If you’re planning to buy a vehicle from a private seller, you may consider a private party auto loan.
There are plenty of private party lending solutions for vehicle purchases through a private seller. By securing a private party auto loan, you can finance a private vehicle purchase the same as you would through a car dealership.
What is a private party auto loan?
Private party auto loans are lending solutions designed for those choosing to transact with a private lien holder. These loans make it easier for people to finance their private vehicle transactions while also avoiding unnecessary markups from dealerships. However, these loans come with some risks.
For example, private party auto loans are not as widely available as those offered on new vehicle purchases. These loans also often come with a higher APR attached to them.
However, there are ways to mitigate the risks associated with private party auto loans and find a lender that can offer an affordable rate that works for your specific financial situation.
How does a private party auto loan work?
There are a few simple steps you’ll need to follow to secure the best private party auto loan solution available:
Credit check: Prior to finding a lender, you’ll need to first check your credit. This will give you a better understanding of what interest rates and loan amounts may be available to you.
Budget accordingly: Once you know your credit score, it will be easier for you to set a realistic budget and plan how much you can spend out of pocket versus how much you will need to finance.
Vehicle selection: Before you approach a private party auto lender, select the car. Be sure you know the type, age and mileage. This will factor into the type of loan you are eligible to receive.
Loan quotes: In order to secure the best lending solution, you’ll need to solicit quotes from a few prospective lenders. Shop around to find the loan products that best suit your needs.

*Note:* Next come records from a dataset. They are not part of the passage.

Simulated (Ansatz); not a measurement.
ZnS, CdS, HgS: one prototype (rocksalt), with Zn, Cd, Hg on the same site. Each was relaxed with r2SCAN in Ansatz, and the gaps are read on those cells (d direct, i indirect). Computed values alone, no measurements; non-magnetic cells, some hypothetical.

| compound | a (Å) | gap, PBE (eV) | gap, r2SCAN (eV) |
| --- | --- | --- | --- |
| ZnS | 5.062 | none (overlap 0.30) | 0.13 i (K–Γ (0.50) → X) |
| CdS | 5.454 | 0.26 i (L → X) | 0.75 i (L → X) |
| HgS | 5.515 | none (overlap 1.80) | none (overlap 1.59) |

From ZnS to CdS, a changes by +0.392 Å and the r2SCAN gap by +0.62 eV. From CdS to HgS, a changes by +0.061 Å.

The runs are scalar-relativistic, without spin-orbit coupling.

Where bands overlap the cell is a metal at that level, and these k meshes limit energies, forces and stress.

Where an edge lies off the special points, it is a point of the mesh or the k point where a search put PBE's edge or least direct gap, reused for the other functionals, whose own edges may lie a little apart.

Loan finalization: Once you’ve selected a private party auto loan that works for you, your chosen lender will send a check to either you or directly to the seller. They may even provide direct deposit to your account. Note that the transfer of funds may take a few days, so be sure to communicate this with the private seller.
Transfer ownership: This step largely depends on the state in which you are transacting with a private seller. Consult with your state’s Department of Motor Vehicles to understand what processes are necessary in order to transfer ownership into your name.
Payment schedule: Many private party auto lenders provide the option to set up autopay, or make payments manually through an online portal. Discuss your options with your chosen lender to avoid missing payments.
Where to get a private party auto loan
You can secure a private party auto loan through large financial institutions, local credit unions and online lenders. Note that loan products vary from institution to institution, and not all lenders carry private auto loans as an option.
Additionally, when seeking out a private party auto loan, some lenders may require the vehicle to meet certain criteria to be eligible for receipt of such a loan. For instance, they may require the car to be under 10 years old with less than 120,000 miles in order to qualify for a loan. Still other lenders may set a minimum loan amount prior to consideration. Be sure to carefully review the lender’s criteria before agreeing to receive their loan product.
Can you get a private party auto loan with bad credit?
Private party auto loan options exist for all credit situations. Even those with poor credit can be eligible to receive such a loan. However, as with all bad credit loans, these products come with a higher interest rate, and therefore will have higher monthly payments.
If you have time before purchasing the vehicle becomes absolutely necessary, consider holding off on the purchase until you’re able to improve your credit score. While a few months’ time won’t transform your credit from poor to perfect, it can provide enough of a difference to earn some savings on the interest rate and monthly payments.
Alternatives to private party auto loans
If your credit is too poor or the vehicle you selected doesn’t match the lender’s criteria, there are alternatives you can pursue to buy through a private seller. The top alternative after trying to secure a private party auto loan is attempting to get a personal loan. Unsecured personal loans are one of the top alternatives because they don’t require the lender to take into consideration what you are planning to purchase. Instead, the lender only considers your income and credit score to determine your loan eligibility.
This may be a good option for you if:
The selected vehicle is too old or has too many miles on it.
The vehicle is being purchased with a salvage title.
The minimum loan amount is more than you wish to borrow
While this option can allow you to purchase the vehicle you want, personal loans may carry higher interest rates compared to private party auto loans.
When planning to purchase a vehicle from a private seller, private party auto loans provide a great option for those seeking to avoid dealership markups.
Interested buyers must do their due diligence and ensure the vehicle they select meets the lender’s criteria, and that their credit score is high enough to earn them the desired loan at an affordable interest rate.
When all else fails, an unsecured personal loan can be used; however, these products may come with a higher interest rate and may end up costing more overall. Be sure to weigh your options accordingly and shop around before deciding on a specific lender or loan product.